Later, it suffered, as did so many things, under the censure of Dr Johnson. Boswell reports that Burke, who had heard of Johnson's "scale of liquors" in which claret is allocated only to boys, exclaimed: "Then let me have claret: I love to be a boy; to have the careless gaiety of boyish days." To which Johnson replied: "I should drink claret too, if it would give me that; but it does not: it neither makes boys men, nor men boys. You'll be drowned by it, before it has any effect upon you."

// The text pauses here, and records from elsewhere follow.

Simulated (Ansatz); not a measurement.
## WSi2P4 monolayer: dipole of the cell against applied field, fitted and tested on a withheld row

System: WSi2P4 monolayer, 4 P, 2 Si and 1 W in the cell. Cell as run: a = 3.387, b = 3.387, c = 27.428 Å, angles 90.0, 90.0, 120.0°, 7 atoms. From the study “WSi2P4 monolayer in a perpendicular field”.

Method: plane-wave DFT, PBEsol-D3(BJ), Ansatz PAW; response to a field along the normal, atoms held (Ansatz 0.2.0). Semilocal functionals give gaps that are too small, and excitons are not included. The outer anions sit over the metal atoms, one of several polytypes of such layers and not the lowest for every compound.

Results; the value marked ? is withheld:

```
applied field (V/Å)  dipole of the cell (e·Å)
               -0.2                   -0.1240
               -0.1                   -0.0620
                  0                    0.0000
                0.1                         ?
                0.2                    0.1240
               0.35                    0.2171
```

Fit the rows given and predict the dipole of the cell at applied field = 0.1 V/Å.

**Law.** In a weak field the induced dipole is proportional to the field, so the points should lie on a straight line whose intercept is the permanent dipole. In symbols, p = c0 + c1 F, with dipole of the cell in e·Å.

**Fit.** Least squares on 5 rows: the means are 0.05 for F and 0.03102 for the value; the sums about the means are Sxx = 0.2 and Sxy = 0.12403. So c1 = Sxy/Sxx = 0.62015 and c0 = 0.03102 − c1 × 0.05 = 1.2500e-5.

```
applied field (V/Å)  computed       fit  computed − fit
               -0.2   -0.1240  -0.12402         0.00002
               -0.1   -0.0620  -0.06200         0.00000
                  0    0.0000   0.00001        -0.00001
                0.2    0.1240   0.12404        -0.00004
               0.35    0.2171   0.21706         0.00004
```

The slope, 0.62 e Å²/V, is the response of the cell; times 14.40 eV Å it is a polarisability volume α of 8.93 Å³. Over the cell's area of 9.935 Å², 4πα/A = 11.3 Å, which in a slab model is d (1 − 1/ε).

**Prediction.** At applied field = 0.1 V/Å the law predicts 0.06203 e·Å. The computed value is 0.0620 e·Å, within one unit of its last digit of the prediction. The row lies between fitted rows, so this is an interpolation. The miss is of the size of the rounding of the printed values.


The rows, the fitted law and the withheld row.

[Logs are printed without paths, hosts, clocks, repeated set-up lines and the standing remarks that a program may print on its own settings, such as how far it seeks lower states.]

So it is likely that Mr Weston's good wine was port (or just possibly Madeira). Since the late seventeenth century, and particularly following the Methuen Treaty of 1703, the English had developed a taste for the wines of Portugal, which could withstand the fatigues of transport much better than their French counterparts. Stories of Burgundy, and even Hermitage, going sour before they reach their English purchasers are commonplace in the 18th century. But port is rendered stronger, sweeter and more stable by the addition of brandy, which halts the fermentation of the natural sugars. Problems of adulteration during the mid-18th century, when it was not uncommon for the wine to be "dressed" with elderberry juice, had been resolved by the formation in 1756 of the Douro Wine Company, which guaranteed quality. Austen had the opportunity to know something of all this. In a letter to her sister Cassandra in October 1798 she reports that she has been entrusted with "the keys of the Wine & Closet".
Perhaps more remarkable than what Mr Elton had been drinking is the way he has been drinking. We are told that he "had only drunk wine enough to elevate his spirits, not at all to confuse his intellects", and that he was therefore in a "half and half state". Port is a drink which is falling out of fashion, as people increasingly prefer wines which are lighter in alcohol and drier in finish (or at least say they do — some Australian Shiraz wines can be almost as strong and taste almost as sweet as port). But Mr Elton's precision of drinking is perhaps the most arresting detail in this episode. Mr Elton is not always a very attractive character, and a certain instrumentality in respect of his own emotions is at the centre of the reader's suspicion of him. He is a creature of surface charm and inward calculation. Although outwardly convivial, he does not surrender to the sociability at Randalls, being "one of the first" to rejoin the ladies in the drawing room. Those who somehow remain self-possessed when drink is circulating are traditional and proper objects of resentment. They observe and merely pretend to participate. Who knows what they may remember, and even repeat?
Notwithstanding the moral coldness which on this occasion dictates it, Mr Elton's skill at hitting and sustaining the point of balance he manages to achieve at the Westons' dinner party, of elevation without confusion, is a technique well worth cultivating in this age of binge-drinking.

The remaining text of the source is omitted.